The LSA secrets store is a protected storage area used the the Local Security Authority (LSA) system in Windows to keep important pieces of information safe from prying eyes. As with Syskey, however, we will see that these secrets are only obfuscated, and once the mechanism is known, we can extract them from the registry with ease. Even without knowing the obfuscation algorithm, however, it is possible to read the values of this data using the LsarQuerySecret function exported by lsasrv.dll, but only if one has the LocalSystem privilege (for example, if the process is running under the SYSTEM account).

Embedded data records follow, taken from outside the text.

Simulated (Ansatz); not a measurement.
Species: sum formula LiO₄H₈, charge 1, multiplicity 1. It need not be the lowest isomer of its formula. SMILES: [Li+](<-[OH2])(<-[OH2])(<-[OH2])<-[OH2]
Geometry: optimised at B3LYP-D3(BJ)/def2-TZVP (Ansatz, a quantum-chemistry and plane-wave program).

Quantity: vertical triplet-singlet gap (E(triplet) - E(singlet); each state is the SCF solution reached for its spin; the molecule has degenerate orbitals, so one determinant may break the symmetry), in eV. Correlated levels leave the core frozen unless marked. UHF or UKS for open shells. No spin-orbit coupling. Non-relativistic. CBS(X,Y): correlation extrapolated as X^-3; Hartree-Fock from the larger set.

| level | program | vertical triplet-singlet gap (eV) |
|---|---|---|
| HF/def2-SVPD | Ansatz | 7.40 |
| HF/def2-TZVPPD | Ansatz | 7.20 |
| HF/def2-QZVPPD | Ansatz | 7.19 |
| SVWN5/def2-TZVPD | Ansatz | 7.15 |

What kind of data is stored in these secrets? Here are a few that I've come across:

  • $MACHINE.ACC: has to do with domain authentication, see KB175468

  • DefaultPassword: password used to logon to Windows if auto-logon is enabled

  • NL$KM: secret key used to encrypt cached domain passwords

  • L$RTMTIMEBOMB_[...]: FILETIME giving the date when an unactivated copy of Windows will stop working

So it could clearly be of great use in some cases to be able to read these secrets. To take one example, if one wanted to know when the system was installed, one could look at the value of L$RTMTIMEBOMB, and then subtract 30 days (Windows gives you 30 days from the time you installed to activate the product before it stops working). And, of course, dumping the cached domain logon credentials requires us to be able to get the value of NL$KM.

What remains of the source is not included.